British Gas owner Centrica has lost 261,000 domestic customers so far this year, but added it was on track to hit its full-year targets.
The UK's largest energy supplier said the shortfall reflected its decision to end so-called "collective switch" deals, where third party firms negotiate a better deal for a group of customers.
Centrica also added its output was hit by warmer than expected weather in the UK and the US, in a trading update covering the start of its financial year from February.
The group, which serves more than 11 million homes and businesses, also noted that wholesale oil and gas prices have fallen since the group's full-year results three months ago.
However, the group said it was on track to make £250m ($325m) of savings this year, while making capital investments of "no more than" £1bn. It also expects to cut around 1,500 jobs this year, as part of its ongoing round of reductions.
Centrica chief executive Iain Conn said: "Customer service is improving, we have launched new offers delivering choice for customers and rewarding loyalty and we continue to develop our technology capabilities. We remain on track to deliver against our 2017 targets."
The "big six" energy firms – Scottish Power, SSE, British Gas, EDF, Npower and E.ON – have been battling to retain customers following a surge in independent, challenger brands. There are now over 40 domestic energy suppliers to homes.
However, the Conservative Party is expected to include proposals for a cap on expensive standard variable energy tariffs – the most common rate paid by households – in its forthcoming manifesto.
"Centrica does not believe in any form of price regulation", the power group said in its update. "Evidence from other countries would suggest this will lead to reduced competition and choice, and potentially higher average prices."
"We have had a regular and constructive dialogue with the government and have proposed alternative ways to improve the market further and address their concerns, without resorting to price regulation."
Scottish Power, among other major suppliers, has also said that the introduction of price caps will hurt consumer competition and choice.
However, the market had been expecting a clampdown on some tariffs after most of the "big six" energy companies announced price hikes earlier this year, sparking outrage from MPs and consumer groups.

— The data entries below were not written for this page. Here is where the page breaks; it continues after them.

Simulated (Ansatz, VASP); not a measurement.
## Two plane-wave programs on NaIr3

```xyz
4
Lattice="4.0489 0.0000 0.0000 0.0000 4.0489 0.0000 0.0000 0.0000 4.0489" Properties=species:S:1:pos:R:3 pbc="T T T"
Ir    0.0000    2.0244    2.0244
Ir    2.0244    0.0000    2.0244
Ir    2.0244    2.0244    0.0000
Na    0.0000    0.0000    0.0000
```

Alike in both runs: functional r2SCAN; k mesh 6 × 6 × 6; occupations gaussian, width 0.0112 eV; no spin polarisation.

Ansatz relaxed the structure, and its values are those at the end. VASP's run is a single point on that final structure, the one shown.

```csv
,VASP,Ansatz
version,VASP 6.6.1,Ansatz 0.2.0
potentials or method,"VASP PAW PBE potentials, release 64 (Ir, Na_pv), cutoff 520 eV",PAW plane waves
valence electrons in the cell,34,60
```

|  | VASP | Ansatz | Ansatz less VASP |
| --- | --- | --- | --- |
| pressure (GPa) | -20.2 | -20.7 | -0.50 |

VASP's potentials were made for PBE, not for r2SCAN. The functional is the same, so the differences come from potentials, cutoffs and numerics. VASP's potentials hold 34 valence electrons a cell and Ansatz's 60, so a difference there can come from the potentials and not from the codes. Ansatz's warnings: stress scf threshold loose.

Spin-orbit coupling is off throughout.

These groups complained that consumer prices for gas and electricity rose, despite wholesale prices remaining lower than they were in 2014.
British households have spent £7bn more than they should have on energy bills over the last three years, small energy supplier First Utility said in March.
The idea of a cap on household energy tariffs was first put forward by former Labour leader Ed Miliband in the run up to the 2015 general election.